David Croal Thomson was an art dealer and amateur artist. He married Alice Mary Halton in 1884. She died in 1928. The Thomsons had three sons and five daughters. In 1896 JW made a lithograph of Thomson's daughter, Little Evelyn (C.146), of whom he was fond.
From 1878 to 1896 Thomson was the director of the London branch of the French firm of art dealers Boussod, Valadon & Cie. The London branch, known as the Goupil Gallery, was located at 116-117 New Bond Street.
Thomson had a particular interest in Dutch art, the Barbizon school and the New English Art Club at a time when French and Dutch landscape painting was popular among Scottish collectors. He shared this interest with the dealer Alexander Reid, who worked for a time with Boussod, Valadon & Cie in Paris. Thomson also sought to promote the cause of Impressionism in Britain. However, a Monet exhibition he organised in 1889 was ill- attended. From 1892-1902, Thomson edited the Art Journal as well as contributing to the Studio, Magazine of Art, Scotsman and Encyclopaedia Britannica. He also published a number of works including The Barbizon School of Painters (1890), Corot (1892) and The Brothers Maris (1907). McLure Hamilton describes him as having 'won for himself a premier position among connoisseurs and writers on Art.'
Thomson was a great admirer of JW, whom he met in 1880. In 1891 JW entrusted him with the exhibition of Arrangement in Grey and Black, No. 2: Portrait of Thomas Carlyle (YMSM 137) in London before it left for Glasgow. In the 1890s he became JW's principal dealer, buying and selling considerable numbers of JW's paintings, watercolours, pastels, etchings and lithographs. Thomson was loyal and their dealings good natured. He wrote, 'I became convinced that all Mr Whistler's quarrels originated because the person concerned did not correctly understand and appreciate his work'. Thomson, who had himself studied drawing and painting, painted a number of nocturnes in the late 1870s that 'were the source of some interesting and good-humoured chaff' from JW.

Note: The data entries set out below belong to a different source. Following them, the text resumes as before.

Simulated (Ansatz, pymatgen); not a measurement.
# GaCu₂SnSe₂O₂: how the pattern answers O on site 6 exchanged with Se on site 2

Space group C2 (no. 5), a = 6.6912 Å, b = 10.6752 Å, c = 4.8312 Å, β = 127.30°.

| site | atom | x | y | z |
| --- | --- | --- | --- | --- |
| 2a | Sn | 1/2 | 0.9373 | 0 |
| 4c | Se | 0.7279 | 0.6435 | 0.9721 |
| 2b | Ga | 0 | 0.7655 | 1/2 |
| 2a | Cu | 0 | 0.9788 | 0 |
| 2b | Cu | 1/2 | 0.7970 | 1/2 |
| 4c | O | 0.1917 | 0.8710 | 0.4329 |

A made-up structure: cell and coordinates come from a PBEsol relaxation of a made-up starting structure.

Thomson played an instrumental role in the sale of JW's Arrangement in Grey and Black: Portrait of the Painter's Mother (YMSM 101) to the Musée du Luxembourg in 1891. In March 1892 the Goupil Gallery held a very successful retrospective of JW's work Nocturnes, Marines and Chevalet Pieces. JW called it 'my heroic kick in Bond Street'. The two men were in correspondence from 1881 until 1902.
Thomson, D. C., 'New Pictures by Mr Whistler', Art Journal, January 1897, pp. 10-11; Thomson, D. C., 'James Abbott McNeill Whistler: Some Personal Recollections', Art Journal, September 1903, pp. 265-68; Thomson, D. C., 'Whistler and his London Exhibitions', Art Journal, April 1905, pp. 107-11; Thomson, D. C., 'The Late George McCulloch', Art Journal, February 1908, pp. 43-44; Thomson, D. C., Barbizon House: An Illustrated Record, London, 1919 - also 1924, 1927 and 1928.
Pennell, Elizabeth Robins, and Joseph Pennell, The Life of James McNeill Whistler, 2 vols, London and Philadelphia, 1908; Hamilton, John McLure, Men I Have Painted, London, 1921; Young, Andrew McLaren, Margaret F. MacDonald, Robin Spencer and Hamish Miles, The Paintings of James McNeill Whistler, New Haven and London, 1980; Houfe, Simon, 'David Croal Thomson, Whistler's Aide-de-camp', Apollo, vol. 119, 1984, pp. 112-19; Who was who: a cumulated index, 1897-1990, London, 1991; MacDonald, Margaret F., James McNeill Whistler. Drawings, Pastels and Watercolours. A Catalogue Raisonné, New Haven and London, 1995; Whiteley, Linda, 'Boussod, Valadon et Cie', The Grove Dictionary of Art Online, ed. L. Macy, http://www.groveart.com (accessed 10 July 2002).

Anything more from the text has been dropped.